One of the things I love best about my job is finding the methods that work best with specific dogs. I’ve blogged about walking before (a lot), and now I’m going to do it again.
I’m looking at two very different case studies: Darcy and Obi. Both dogs are highly leash reactive (which means aggressive toward other dogs when they’re on their leashes, but fine when they’re off leash).
Darcy is a 40-pound mix, very leggy and energetic, around 2 years old. She was rescued around 1-1.5 years by her lovely family, who work very hard with her. To look at her, you’d guess she’s a border collie mix of some sort, with some shepherd or doberman or rottweiler, given the color on her legs.

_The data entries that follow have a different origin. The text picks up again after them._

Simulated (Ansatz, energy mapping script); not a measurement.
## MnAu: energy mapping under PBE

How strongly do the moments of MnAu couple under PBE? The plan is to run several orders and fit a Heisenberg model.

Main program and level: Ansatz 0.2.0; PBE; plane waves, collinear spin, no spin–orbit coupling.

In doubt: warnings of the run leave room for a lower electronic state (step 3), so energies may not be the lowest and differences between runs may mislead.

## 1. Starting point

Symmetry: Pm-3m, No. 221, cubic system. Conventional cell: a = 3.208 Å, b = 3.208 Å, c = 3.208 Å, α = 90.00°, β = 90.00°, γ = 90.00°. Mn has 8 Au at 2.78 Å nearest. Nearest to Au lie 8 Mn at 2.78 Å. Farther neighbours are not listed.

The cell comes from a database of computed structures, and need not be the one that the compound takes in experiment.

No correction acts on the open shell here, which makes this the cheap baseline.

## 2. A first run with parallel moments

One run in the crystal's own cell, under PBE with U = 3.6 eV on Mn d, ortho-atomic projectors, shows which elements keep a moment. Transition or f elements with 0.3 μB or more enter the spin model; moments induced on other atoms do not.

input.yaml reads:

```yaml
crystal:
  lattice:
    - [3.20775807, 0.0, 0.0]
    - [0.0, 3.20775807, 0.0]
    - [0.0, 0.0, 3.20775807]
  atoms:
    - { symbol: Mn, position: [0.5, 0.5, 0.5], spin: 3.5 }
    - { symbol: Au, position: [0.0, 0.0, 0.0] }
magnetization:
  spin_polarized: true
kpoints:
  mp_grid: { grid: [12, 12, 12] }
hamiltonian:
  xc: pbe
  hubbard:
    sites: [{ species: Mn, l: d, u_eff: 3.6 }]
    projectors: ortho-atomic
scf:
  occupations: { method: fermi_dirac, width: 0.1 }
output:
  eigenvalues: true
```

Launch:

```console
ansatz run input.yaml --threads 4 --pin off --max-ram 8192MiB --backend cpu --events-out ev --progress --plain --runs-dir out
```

After working with Darcy for nearly a year with improvement I would normally expect to see in a few months, we decided I should take her out on my own for a few days to see what I could find that would work for her. This is what worked.
First we used a slip lead. A martingale would have worked, too. A prong collar increased her anxiety and aggression, and a face harness — because of the leaping, flipping, and lunging she does — could be dangerous. Though Darcy knows a perfect heel, I quickly found that when she was already stressed out or feeling reactive, confining her that way made her worse in the long term. We did a lot of no-pull walking, but I didn’t focus on whether or not she was right beside me; just that she was on a loose leash and relaxed. If I saw a dog coming or we neared a stationary dog, I would do soft reversals (not reprimanding her, just turning away) and let her feet move. We did a lot of circling — in the horse world, it would be called lunging, when the animal circles around you at the end of their lead. Keeping in motion kept her calmer overall.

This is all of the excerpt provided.